Pirates Now and Then
If we thought incoming president Barack Obama had a lot on his plate before, we can add another international crisis to the growing list.
The United Nations has just endorsed a plan to recommend freezing the assets of pirates like those off Somalia, and imposing a "travel ban" on them. But the AK-47-wielding privateers are undeterred by what can only be described as an impotent symbolic decree, from a largely impotent symbolic international body. It will be up to the US and other nations to address the rising threat of piracy before it is too late. And Obama should get in touch with his hawkish side real fast.

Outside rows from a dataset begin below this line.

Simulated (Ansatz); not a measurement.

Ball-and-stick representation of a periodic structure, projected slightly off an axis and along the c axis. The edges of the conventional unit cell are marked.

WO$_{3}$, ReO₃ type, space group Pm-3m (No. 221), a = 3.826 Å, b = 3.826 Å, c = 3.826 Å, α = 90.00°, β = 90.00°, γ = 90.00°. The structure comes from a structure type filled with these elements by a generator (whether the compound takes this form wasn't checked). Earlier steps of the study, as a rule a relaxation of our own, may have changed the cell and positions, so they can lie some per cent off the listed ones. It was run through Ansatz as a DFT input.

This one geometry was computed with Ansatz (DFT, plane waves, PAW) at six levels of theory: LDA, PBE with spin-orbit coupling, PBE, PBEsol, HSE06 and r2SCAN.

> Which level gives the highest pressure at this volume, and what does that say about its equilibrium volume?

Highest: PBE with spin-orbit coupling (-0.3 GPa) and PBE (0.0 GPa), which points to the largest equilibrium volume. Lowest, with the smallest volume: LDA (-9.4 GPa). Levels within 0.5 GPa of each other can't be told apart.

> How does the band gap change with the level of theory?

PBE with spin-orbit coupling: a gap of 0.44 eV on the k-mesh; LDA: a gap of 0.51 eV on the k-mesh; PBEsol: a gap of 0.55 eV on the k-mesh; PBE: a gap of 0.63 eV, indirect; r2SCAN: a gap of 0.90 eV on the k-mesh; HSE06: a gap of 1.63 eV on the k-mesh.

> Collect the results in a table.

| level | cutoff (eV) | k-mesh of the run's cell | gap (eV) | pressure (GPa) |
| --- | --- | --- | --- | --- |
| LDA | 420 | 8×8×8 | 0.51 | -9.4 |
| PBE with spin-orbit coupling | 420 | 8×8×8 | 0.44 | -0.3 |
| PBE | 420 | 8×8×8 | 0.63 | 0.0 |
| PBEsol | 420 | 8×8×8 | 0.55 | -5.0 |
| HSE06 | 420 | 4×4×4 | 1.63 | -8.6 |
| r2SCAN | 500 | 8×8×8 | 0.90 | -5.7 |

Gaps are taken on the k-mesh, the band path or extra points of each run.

While it’s likely he and his as yet incomplete staff are looking primarily at the conflicts in Iraq and Afghanistan, with perhaps tertiary concern for Russia, the threat to international waters — and not just off Somalia — is quickly becoming an unchecked and out-of-control war-in-waiting, one that the rogue bands of marauders are currently winning summarily.
The Somali pirates took nearly 100 ships this year, and made off with valuable loot in the form of oil, weapons, food and resources, much of which never made it back to starving and struggling Somalis on land of course. It’s become nearly impossible to stop them, so corporations and countries have been meeting their ransom requests, which are routinely in the millions, just in order to get their crews back alive.
It’s not that their technology or weapons capabilities are all that sophisticated. By most accounts they use rickety speed boats, AK 47s, rocket-propelled grenades and market-available GPS devices. But they have been traveling farther and farther off the coasts, and the danger areas are growing. With every weapon cache they take and every million-dollar ransom they harvest, it is only a matter of time before important water ways are virtually un-navigable and Somalia sinks even deeper into a black hole of collapse.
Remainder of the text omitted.